What is needed is the government’s money (ours really) to be spent on an in-depth study of the effect of online sales and how mini-civic centres can be sustainable to give communities a focus.

I notice our local Tory councillors, both parish and at borough level, welcome the steady erosion of the town’s centre by welcoming out-of-town development. With similar closing in the town centre there will be no net job gains and the road structure is already there.

Bob Pixton, Abney Moor, Liden

Is US really our friend?

Do we need the USA on our side, as John L Crook claims (SA, October 12)?

Well, if we choose to stab our friends over the channel in the back, we will need all the friends we can find. Unfortunately, the USA never acts as anybody’s friend; it always puts its own interests first. The only difference with Trump is that he states this explicitly.

This is plain from 20th century history. World War One? Lets wait until we are sure Germany won’t win (and then wait for a good excuse). World War Two? Yes sirree, we are happy to rent you lots of war material, you can pay us back over the next 60 years - until Japan attacked them, naturally, and then their main interest was to prevent the USSR dominating Europe.

Suez: we could do with a little support, Uncle Sam... tumbleweed. Falklands? Not in our interest, sorry. Iraq: any chance of a hand, GB? Of course, not like our army and navy have anything else to do.

And on it goes, with their recent betrayal of the Kurds and the case of the runaway ‘diplomat’. Seriously, is there as a single case where the USA has acted out of friendship to any other country?

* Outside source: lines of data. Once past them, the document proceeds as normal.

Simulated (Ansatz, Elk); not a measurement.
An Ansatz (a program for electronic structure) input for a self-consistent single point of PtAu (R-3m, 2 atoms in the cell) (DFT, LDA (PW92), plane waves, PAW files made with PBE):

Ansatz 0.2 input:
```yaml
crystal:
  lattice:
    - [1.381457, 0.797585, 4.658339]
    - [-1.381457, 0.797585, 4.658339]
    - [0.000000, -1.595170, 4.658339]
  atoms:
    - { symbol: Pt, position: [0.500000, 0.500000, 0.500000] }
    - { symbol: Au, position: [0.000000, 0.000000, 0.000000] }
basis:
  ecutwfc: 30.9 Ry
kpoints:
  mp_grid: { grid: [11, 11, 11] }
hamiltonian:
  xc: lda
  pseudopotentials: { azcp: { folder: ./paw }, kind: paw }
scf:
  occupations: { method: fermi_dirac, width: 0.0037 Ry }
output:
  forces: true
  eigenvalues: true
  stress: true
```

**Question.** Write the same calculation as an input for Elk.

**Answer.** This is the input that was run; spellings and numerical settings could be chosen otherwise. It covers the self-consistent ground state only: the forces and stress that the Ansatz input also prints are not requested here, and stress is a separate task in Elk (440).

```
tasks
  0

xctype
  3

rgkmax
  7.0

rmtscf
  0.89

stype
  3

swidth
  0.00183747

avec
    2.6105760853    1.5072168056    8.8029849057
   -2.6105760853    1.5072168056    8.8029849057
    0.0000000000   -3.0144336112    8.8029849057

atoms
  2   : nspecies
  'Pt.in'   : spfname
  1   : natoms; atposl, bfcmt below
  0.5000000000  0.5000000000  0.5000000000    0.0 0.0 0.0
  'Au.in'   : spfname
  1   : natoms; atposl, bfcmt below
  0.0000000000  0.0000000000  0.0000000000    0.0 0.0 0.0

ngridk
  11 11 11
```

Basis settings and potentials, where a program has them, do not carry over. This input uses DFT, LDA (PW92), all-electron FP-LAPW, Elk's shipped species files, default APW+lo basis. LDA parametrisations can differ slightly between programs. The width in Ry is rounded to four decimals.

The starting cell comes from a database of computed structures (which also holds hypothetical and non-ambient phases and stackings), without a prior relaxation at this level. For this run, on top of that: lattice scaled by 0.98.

Howard March, Tudor Crescent, Stratton St Margaret

Not all leavers are insular

Regarding the dispute between pro-EU John Stooke and pro-Brexit John Crook (SA letters), it is clear that the points made by Mr Stooke on US trade policy are completely avoided by the waffling Mr Crook but something else needs clarifying.

While Mr Crook has the right to believe any mythology he wishes, he really has no right to presume to be speaking for anyone else. He writes: “‘misguided insular, backward minority’, well that’s me and the other 17.4 million who agreed to leave”. As one of the 17.4 million I have no problem with Mr Crook admitting his own backward insularity, I object strongly to that description being used to characterise my position or millions of other EU critics.

I think Mr Stooke’s prediction of a “bright future” within the EU neglects the neo-liberal, pro austerity, pro big business politics of that institution and is way too rosy. He also neglects the growing storm clouds of global economic crisis.

But on the other side Mr Crook’s Brexit is an appeal to fantasy. His appeal to an “eye-watering agreement with the US” shows total ignorance of what the US itself stated about its trade policy as. Its official explanation in 2016 that US trade policy “increases US leadership and strengthens the US economy”. It sees protective rules as a trade barrier.